Audi Brings Two New US-Market RS Cars To NYC Auto Show: 400 HP TT RS And RS 3 Sedan – Forbes
Audi will present two RS models for the U.S. market at the New York auto show next week. Both TT RS and RS 3 sedan are powered by an all-new 400 horsepower 2.5-liter 5-cylinder turbo. As is customary with the current generation of Wunder Turbos, maximum torque of 354 lb.-ft. is available over a wide spread, between 1700 and 5850 rpm. Both cars should be very easy to exploit. Both vehicles have a 7-speed dual-clutch transmission that offers the sort of launch control function one finds in all VW Group performance vehicles, from Porsches and Lamborghinis to Audis.
Quattro all-wheel drive is standard in both cars, and mandatory to put so much power down. An electrohydraulic multi-plate clutch can send nearly 100 percent of available torque to the rear wheels, and can constantly adjust distribution of torque to help maximize grip and control.
Also following patterns of the VW Group, including even VW Golf R, there are four distinct drive modes: comfort, auto, dynamic and individual. Individual allows a mix-and match of powertrain and suspension calibrations. Each of the various modes allows the driver to change shift points, steering weight and action, throttle response and, if equipped with the optional magneto-rheological dampers, suspension damping. In cars of this sort, magneto-rheological dampers seem as mandatory as quattro—this is not the place to get tight with cash. Magneto-rheologicals enhance ride quality on a bumpy highway, and help on a mountain road.

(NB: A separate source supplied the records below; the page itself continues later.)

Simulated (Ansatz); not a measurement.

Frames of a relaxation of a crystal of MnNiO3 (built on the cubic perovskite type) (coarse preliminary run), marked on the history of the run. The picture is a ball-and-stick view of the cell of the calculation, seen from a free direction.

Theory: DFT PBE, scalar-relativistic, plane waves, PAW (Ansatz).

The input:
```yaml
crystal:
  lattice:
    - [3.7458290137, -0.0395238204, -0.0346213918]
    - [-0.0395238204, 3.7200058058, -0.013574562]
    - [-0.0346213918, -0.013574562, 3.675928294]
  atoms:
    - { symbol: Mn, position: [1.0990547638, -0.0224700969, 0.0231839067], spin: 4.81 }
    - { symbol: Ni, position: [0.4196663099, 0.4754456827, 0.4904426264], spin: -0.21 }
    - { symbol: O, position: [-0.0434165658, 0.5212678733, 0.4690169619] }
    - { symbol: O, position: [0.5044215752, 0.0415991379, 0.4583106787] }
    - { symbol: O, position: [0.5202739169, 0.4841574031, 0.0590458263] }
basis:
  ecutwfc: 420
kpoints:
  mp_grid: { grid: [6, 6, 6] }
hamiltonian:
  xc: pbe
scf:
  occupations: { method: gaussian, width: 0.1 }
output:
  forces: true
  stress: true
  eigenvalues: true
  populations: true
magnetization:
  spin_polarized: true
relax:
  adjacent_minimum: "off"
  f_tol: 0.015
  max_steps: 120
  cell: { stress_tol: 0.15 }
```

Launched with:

Optional carbon-ceramic front disc brakes are expensive to buy and maintain, and are only a benefit to extremely aggressive drivers because they only perform to optimum when good and hot. Both cars have standard 8-piston monobloc brake calipers and metal rotors—that’s a lot of brake. Carbon-ceramic front brake discs are available and are roughly 8 lbs. lighter, which might slightly enhance steering feel and the suspension’s action on turn-in, though with power flowing to the front wheels an RS will not match the steering purity of competing rear-drive cars. When really driven hard, these carbon-ceramic brakes are far less likely to fade, but they are also prone to scratchy noise when cold. When cold, they do not possess the same consistent initial bite that the less exotic metal brakes do.